A special survey of 3,890 acres by Thomas E. Rowland, for example, on Deer Creek of the Lolo National Forest indicated that mature, merchantable timber stood on approximately 2,573 acres. However, inasmuch as the Deer Creek drainage was in a working circle where there would be little commercial demand, Rowland proposed that this site be used to establish an experimental area for work on mensurational, silvicultural, and planting problems and to conduct physiological and pathological studies. From 1929 to 1938, timber surveys were conducted on most of the forests of the region, and in several, including the Deerlodge and the St. Joe, five surveys were made during an 8-year period. [33] These surveys facilitated the development of timber management plans and contributed to early attempts to develop sustained-yield programs.

Timber Management Plans and Sustained Yields

As of January 1, 1932, only 21 percent of the national forest timber was covered by detailed management plans. Management plans typically contained a description of the region and the forest, statements regarding the economic situation, silvicultural policy, administrative objectives, timber sale policy including allowable cuts and salvage, and a map of the national forest or of the working circle.

A sampling of many of the working circles of the Region 1 national forests (for example, the Salmon River, South Fork, and Middle Ford working circles of the Nez Perce; the Lincoln working circle of the Helena; and the Ashland working circle of the Custer) indicated that in 1941, few operated on the basis of timber management plans. An exception might have been the Beaverhead working circle on the Beaverhead National Forest, which operated on a timber management plan prepared in 1916. A plan for the entire St. Joe National Forest was prepared in 1941, as was a management plan for the Bitterroot working circle on the Bitterroot National Forest. The first timber management plan on the Gallatin was prepared in 1961 for the Big Timber working circle, although there was an older plan for that circle prepared when it was a part of the Absaroka National Forest. [34]

Sustained-yield management planning depended heavily on timber surveys and the development of timber management plans, but the definition of "sustained yield" changed over the years. Originally, the term meant "a botanically oriented yield equals-growth policy." During the New Deal, the concept changed to "the need to coordinate public and private timber supplies to achieve a stable market." In the 1920's and 1930's, Region 1 was conscious of the idea that sustained-yield management was inextricably tied to the welfare of the local community and forest industries. Regional Forester Richard H. Rutledge was interested in sustained-yield management, as was David T. Mason, who formerly worked on timber survey and classification in Region 1 and now taught at the University of California School of Forestry. Mason indicated to Rutledge that Chief Greeley would be congenial to the use of national forest timber "to promote the general adoption of sustained yield by private owners but he is willing to do this only where public opinion would now permit." [35]
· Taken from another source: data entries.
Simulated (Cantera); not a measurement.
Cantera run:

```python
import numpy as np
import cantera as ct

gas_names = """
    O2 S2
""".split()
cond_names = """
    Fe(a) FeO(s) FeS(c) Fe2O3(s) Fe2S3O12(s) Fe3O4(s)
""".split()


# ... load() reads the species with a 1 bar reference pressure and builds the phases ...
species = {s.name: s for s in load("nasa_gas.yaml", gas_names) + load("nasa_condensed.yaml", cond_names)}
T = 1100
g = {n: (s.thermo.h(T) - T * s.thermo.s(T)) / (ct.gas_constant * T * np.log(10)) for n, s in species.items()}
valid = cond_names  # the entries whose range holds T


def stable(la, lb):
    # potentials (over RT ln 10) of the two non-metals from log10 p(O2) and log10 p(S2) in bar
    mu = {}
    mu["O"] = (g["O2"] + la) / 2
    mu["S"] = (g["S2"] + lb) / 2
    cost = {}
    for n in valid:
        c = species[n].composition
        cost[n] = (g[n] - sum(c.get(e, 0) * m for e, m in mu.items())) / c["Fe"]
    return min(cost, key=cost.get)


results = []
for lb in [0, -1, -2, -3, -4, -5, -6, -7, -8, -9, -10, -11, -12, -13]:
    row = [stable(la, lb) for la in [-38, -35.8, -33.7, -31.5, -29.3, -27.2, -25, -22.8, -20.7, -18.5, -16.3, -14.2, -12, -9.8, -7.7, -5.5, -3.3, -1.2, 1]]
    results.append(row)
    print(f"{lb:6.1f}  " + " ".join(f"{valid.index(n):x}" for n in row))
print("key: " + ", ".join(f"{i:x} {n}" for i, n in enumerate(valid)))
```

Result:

There is evidence that in Region 1, industry and the Forest Service did cooperate in promoting sustained-yield management. In 1928, K.A. Klehm of the lumber industry, for example, wrote the following to the regional forester and the supervisor of the Kootenai:

If the proper study and arrangements are made on the Kootenai Forest we should be able to build up a management plan that will put one good sized mill on a sustained-yield basis....There is sufficient timber including both private and Government-owned within Lincoln County to support a mill at Libby on a sustained-yield basis, and it seems the Government as the key owner of the timber stand within Lincoln County should try to develop and sustain such an industry if at all possible. [36]

A sustained-yield management plan was implemented and continued to guide timber policy on the Kootenai National Forest through out the 1930's.

In 1933, Article X of the National Industrial Recovery Act (295 U.S. 495) contained minimum standards for logging performance prescribed by the Forest Service. Despite efforts by industry to soften the logging codes, strict controls were approved by Franklin Roosevelt, and the code became effective in June 1934, only to be invalidated with the National Industrial Recovery Act by the Supreme Court on May 27, 1935. Thereafter, the conservation and sustained-yield thrust of Article X was maintained under timber sale arrangements and through voluntary cooperation between industry and the Forest Service. [37]

Kootenai Supervisor C.S. Webb recommended in 1936 that the Forest Service do what it could to support the J. Neils lumber mill in Libby "as a measure of welfare to the National Forest and the Forest community." He believed that all available timber cuts from private lands and the allowable cut from the national forest would be required to sustain the plant. In 1937, the preliminary "Kootenai Unit Timber Management Plan" included a proposal for a long-term agreement between the forest and the J. Neils Lumber Company that a combined annual cut of 43 million board feet for the next 8 years be scheduled from both public and private land and that, at the end of 8 years, the company's entire cut would be from the National Forest unit. Anaconda Copper timber holdings on the Fisher River were also scheduled for J. Neils Lumber Company use, but future developments on private lands could not be clearly anticipated. [38] It was clear that both public and private interests believed that economic survival on some cooperation and degree of sustained-yield management

Commercial Timber Sales and Free Use

Commercial timber sales in Region 1 climbed sharply in the 1920's, reaching a peak of more than 117.5 million board feet in each of the years 1926 through 1928. Sales declined in 1929 and continued to drop to 77.8 million board feet in 1931 and to 36.2 million in 1932. However, recovery began in 1933 as follows: [39]


Harvest
(mil board feet)
Percent
Western White Pine
193342.263
193478.454
1935101.852
193699.254
1937105.645
193875.652
1939115.460
1940135.261
1941111.837

World War II, of course, precipitated enormous new increases in timber production in the region. It is interesting, however, to note the dependence of the industry on white pine during the depression years.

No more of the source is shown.